Thursday, July 7, 2016

Game of the Day (7/7/91)

Cardinals 8, Cubs 7 (12). St. Louis began the game with Ken Hill, a starter who would go on to a fairly long career. The Cubs started Les Lancaster, who was primarily a reliever and would have a fairly short career.

The Cubs may not have had the better end of the pitching matchup, but they grabbed the early lead despite that disadvantage. Chico Walker led off the game with a single, stole second, and moved to third on a single by Mark Grace. Ryne Sandberg then doubled both runners home, though he was thrown out trying to stretch the hit into a triple. St. Louis made up half of the deficit on Todd Zeile's homer in the bottom of the first. Rick Wilkins opened the second with a single, and made it as far as third before being stranded; Lancaster then set the Cardinals down in order in the home half of the inning.

Chicago extended the lead in the third when Sandberg walked and stole second and Andre Dawson homered to make the lead 4-1. Lancaster worked around a hit by Jose Oquendo in the bottom of the inning, and the Cubs padded their advantage again in the fourth. Wilkins was hit by a pitch to start the frame. Shawon Dunston then hit into a forceout, but Oquendo committed a throwing error in trying for a double play, allowing Dunston to take second. One out later, Lancaster doubled Dunston home, chasing Hill from the mound in favor of Omar Olivares. Walker greeted the new hurler with a single that plated Lancaster and made it a 6-1 game.

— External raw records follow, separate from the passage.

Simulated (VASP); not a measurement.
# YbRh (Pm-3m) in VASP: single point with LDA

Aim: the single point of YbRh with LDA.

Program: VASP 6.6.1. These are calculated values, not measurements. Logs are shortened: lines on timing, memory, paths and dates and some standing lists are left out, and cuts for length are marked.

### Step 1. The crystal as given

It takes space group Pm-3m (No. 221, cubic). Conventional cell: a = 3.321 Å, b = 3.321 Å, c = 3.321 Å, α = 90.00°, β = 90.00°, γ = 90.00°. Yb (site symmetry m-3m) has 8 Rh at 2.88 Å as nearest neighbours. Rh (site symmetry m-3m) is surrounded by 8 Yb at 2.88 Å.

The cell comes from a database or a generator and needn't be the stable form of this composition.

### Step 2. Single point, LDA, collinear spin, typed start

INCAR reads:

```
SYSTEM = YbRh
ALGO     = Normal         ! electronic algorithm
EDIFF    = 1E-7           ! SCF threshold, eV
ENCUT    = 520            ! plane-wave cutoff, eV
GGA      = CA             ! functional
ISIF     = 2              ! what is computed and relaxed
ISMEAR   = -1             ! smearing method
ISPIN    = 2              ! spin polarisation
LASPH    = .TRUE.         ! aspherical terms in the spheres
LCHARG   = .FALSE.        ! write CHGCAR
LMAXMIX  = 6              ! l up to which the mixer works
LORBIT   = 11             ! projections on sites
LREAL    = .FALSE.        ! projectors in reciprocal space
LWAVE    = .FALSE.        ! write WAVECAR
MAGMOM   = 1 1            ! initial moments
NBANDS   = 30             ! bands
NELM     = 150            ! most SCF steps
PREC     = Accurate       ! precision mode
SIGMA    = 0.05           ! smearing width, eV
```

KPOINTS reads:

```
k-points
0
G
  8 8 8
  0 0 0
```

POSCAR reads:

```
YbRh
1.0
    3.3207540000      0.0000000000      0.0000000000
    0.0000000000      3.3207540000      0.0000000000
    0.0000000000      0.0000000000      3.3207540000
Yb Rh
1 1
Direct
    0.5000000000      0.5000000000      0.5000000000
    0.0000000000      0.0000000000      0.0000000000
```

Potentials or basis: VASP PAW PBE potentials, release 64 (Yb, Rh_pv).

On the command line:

Lancaster worked around a Pedro Guerrero single in the fourth, and walked and stranded Oquendo in the fifth. Meanwhile, Olivares set the Cubs down in order in the fifth, and Scott Terry allowed a George Bell single and nothing else in the sixth. After that, the next batter to reach was Tom Pagnozzi when Lancaster plunked him with two outs in the seventh; he would be left on first a batter later.

Sandberg led off the eighth with a double, but was doubled off on a line drive to center. The Cubs made a series of defensive replacements in the bottom of the inning (Walker from third to right, Jerome Walton in to play center, Joze Vizcaino in to play third, Doug Dascenzo from center to left), but none of them involved Lancaster, and the Cardinals made them pay for it. Milt Thompson, Ozzie Smith, and Zeile all singled with one out, bringing home a run. Guerrero struck out, but Felix Jose doubled, making it 6-3. Paul Assenmacher relieved Lancaster and allowed a two-run single to pinch hitter Craig Wilson; Pagnozzi singled as well, putting the tying run at third, but Assenmacher then retired Oquendo to end the inning.

Lee Smith worked around a Wilkins walk in the ninth (despite the fact that Wilkins advanced from first to second on a foulout to the first baseman, which is pretty impressive). Chuck McElroy relieved in the bottom of the inning and allowed a leadoff hit to Ray Lankford, but then coaxed forceouts from the next two hitters. Laddie Renfroe was summoned to go for the last out; by the time he got it, it was no longer the last out, as Zeile and Guerrero had singled to bring the tying run around.

Smith and Renfroe exchanged perfect tenths. Cris Carpenter set the Cubs down in order in the top of the eleventh, and Renfroe did the same to the Cards in the bottom of the inning. The top of the twelfth started with a Dunston single and a Dascenzo double, putting Chicago back in front 7-6. Renfroe hit for himself and popped up, and Walker grounded out, moving the remaining runner to third. Carpenter was then pulled, and Grace and Sandberg both walked against different pitchers before the second one (Willie Fraser) retired Walton to end the inning.

Renfroe remained on the mound for the bottom of the twelfth, and promptly gave up a double to Zeile and a single to Guerrero, retying the game at 7. Felix Jose singled Guerrero to third, Geronimo Pena was intentionally walked to load the bases, and Pagnozzi then singled Guerrero home to end the game.

I have mostly tried to avoid managerial second-guessing in these writeups, both because I have the benefit of considerable hindsight and because the game has changed in significant ways in the last 25 years. But I don't understand this particular game at all.

Les Lancaster had started in his last few appearances, but he spent most of 1991 and most of his career as a reliever. He pitched well at the beginning of this game, but he wasn't necessarily someone who was equipped to go deep into games on a regular basis. So I don't see why the Cubs wouldn't have had him on a shorter leash going into the late innings, five-run lead or no.

But beyond that, after using Assenmacher and McElroy for short stints, Jim Essian placed the game entirely in the hands of Laddie Renfroe, who would make a total of four appearances in his major league career (with an ERA of 13.50). You can't claim fatigue for the bullpen, because Mike Bielecki had gone 8 innings the day before this game, and Frank Castillo threw a complete game the day before that. And you can't claim he was saving them for the next game, because this was the day before the All-Star break.

Renfroe blew not one, but two leads, giving him a remarkable WPA of -.966. And as a result of his being left entirely to his own unrelieved devices on the mound, the Cubs lost a game that they should have won.